Man in Iraq can’t make trial dates

By Darrell Todd Maurina

John Schmuck is accused of battery in connection with a Clovis bar fight in November of 2002. He didn’t show up for court in April 2003, he didn’t show up for another court date last week and a warrant has been issued for his arrest.
But his supporters say he has a good excuse for missing court — the Marine sergeant is stationed in Iraq in the United States’ war against terror.
“I think it is ridiculous — stupid, that’s a better word,” said Schmuck’s father, former Army officer Allen Schmuck of Portales. “I think it’s demoralizing not only to him but also to other troops, his relatives and friends.”
Prosecutor Brent Capshaw said he’s not planning to interrupt Schmuck’s military duties; he’s just ensuring a suspect will be held accountable for an alleged crime.
Capshaw said Schmuck doesn’t need to worry about being arrested while on duty in Iraq, or even when he returns to his base in California.
“I asked that a bench warrant be issued, that it only be confined to the borders of this state, and told (Schmuck’s attorney) that when he gets back, let me know, we will quash the warrant,” Capshaw said. “When he gets back … we’ll go get the warrant quashed, set a trial date, and if he shows up — which I’m sure he will — we can go from there.”

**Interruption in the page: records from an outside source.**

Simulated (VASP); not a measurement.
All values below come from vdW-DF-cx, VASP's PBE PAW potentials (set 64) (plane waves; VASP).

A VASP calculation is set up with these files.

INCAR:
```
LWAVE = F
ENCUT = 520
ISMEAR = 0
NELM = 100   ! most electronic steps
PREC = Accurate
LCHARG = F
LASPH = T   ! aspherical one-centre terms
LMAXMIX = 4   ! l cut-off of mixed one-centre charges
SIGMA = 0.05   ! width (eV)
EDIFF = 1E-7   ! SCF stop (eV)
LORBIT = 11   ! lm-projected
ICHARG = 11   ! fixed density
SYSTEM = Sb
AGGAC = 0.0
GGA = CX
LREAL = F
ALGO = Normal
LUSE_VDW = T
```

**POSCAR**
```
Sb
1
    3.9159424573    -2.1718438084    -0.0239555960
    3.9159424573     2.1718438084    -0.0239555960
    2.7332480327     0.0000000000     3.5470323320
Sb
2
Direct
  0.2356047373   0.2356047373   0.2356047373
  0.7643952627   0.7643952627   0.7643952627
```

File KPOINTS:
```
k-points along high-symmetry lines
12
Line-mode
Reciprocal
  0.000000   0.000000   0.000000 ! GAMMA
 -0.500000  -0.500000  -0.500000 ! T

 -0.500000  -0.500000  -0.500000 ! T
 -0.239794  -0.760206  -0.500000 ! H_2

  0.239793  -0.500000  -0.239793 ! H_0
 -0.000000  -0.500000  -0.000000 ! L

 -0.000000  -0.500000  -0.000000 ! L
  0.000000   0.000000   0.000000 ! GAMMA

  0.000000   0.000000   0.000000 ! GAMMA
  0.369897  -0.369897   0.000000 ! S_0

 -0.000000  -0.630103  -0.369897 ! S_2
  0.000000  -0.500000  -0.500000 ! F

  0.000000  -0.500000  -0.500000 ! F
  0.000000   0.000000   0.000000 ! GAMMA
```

Beth Lindsey, Schmuck’s attorney, said Capshaw’s actions are unnecessary.
“The alternative was just to dismiss the charges without prejudice and then re-file the charges when he comes back from Iraq,” Lindsey said. “It was unbelievable to everyone that Brent Capshaw would make that motion. It was stunning to everyone in the courtroom.”
Capshaw said he filed the failure-to-appear notice because New Mexico rules for speedy trial require that cases be prosecuted within six months or run the risk of being thrown out. Issuing the bench warrant for Schmuck’s arrest stopped the clock on the six-month rule, Capshaw said.
He said Lindsey’s approach might also work, but court precedents aren’t clear.
“Dismissal without prejudice does not stop the time limits on a case from running; it changes the standard,” Capshaw said. “The six-month rule is standard by statute, but there is a subjective standard for the other option.
“In civil practice there is a procedure where if someone is assigned overseas you have to put it on hold until they come back, but I’m not aware of any statute that calls for putting a criminal case on hold for someone who is in the military,” Capshaw said.
Allen Schmuck said his son has provided a list of witnesses who say he was not involved in the bar fight. Schmuck refuses to accept a plea bargain offered by the district attorney’s office on the grounds that he is innocent, according to his father.
Lindsey said while a plea bargain would be easy, she has at least eight or nine witnesses ready to testify to her client’s innocence. John Schmuck refuses to admit to something he believes he hasn’t done just because he’s stationed overseas and can’t show up for trial, his attorney said.
Capshaw said he’s equally confident he’ll win the case.
“It’s up to a jury to decide who they want to believe,” Capshaw said. “The police that investigated and the victim are just as adamant that they have their day in court as Mr. Schmuck is that he has his.”